If there had been a smokers anonymous, I fail to see what I would have gained joining the group? What kind of mind trick is it to be addicted to something that I can not stop on my own and expect someone else to do it for me? Perhaps it is a need that an Anonymous program solves to mend the reason that causes the abuse? Perhaps the real need is to have another person(s) intervene in someone’s behalf that helps them change their behavior?

I really do not know, and I am projecting possibilities of how these programs work. For myself, it seems I continue a behavior until that behavior is no longer important. I relate it to being young, and lonely. How lonely does a person have to be before they accept that maybe they are responsible for their loneliness? If no one knows you are alive, you can not expect someone to find you, and want to hang out with you, or you with them.

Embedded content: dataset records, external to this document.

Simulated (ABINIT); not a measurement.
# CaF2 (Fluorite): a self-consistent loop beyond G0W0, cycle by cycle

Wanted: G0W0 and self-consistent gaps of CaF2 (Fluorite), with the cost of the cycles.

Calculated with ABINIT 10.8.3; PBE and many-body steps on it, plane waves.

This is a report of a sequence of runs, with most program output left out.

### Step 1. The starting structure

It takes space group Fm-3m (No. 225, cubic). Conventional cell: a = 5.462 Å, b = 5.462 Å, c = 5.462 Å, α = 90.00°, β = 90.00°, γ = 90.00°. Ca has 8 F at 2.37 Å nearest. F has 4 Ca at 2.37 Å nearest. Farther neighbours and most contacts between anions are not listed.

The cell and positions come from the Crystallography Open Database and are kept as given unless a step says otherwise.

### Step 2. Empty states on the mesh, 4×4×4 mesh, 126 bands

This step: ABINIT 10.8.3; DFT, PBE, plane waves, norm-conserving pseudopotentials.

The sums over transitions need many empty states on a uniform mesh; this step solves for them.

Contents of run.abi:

My greatest respect to you if you are in one of these programs and it is working for you. More respect for the people who keep the meetings going who were once walking through the doors for the first time themselves. I know I could not spend several hours a week hanging around with smokers, and not take up smoking again myself and become addicted again. It takes some special internal fortitude. How does one be intimate and distant at the same time in these meetings? Perhaps in the anonymous process people find a new kind of courage, or determination that helps them maintain distance while at the same time being close, and able to make real change in helping someone with their addiction.

I have found in my life that bad habits I had were only around until they were replaced by something that I wanted more. Maybe that is the key to why the programs work? People wake up one day so desperate that they want release more than anything else? They look around and the only hand being held out for them is an Anonymous hand, and they take it, because they can’t go through another day living like they are. Then perhaps through the strength of that anonymous hand they conquer their addiction.

Good people all of them. If these good people did not exist, we would have one less measure of how truly wonderful our lives are. Because we can use these people as a measuring stick of how good our lives truly are, we can also see the amazing miracle the people running anonymous meetings really are. I hope I measure up, at least to the length their shadows on a noon day.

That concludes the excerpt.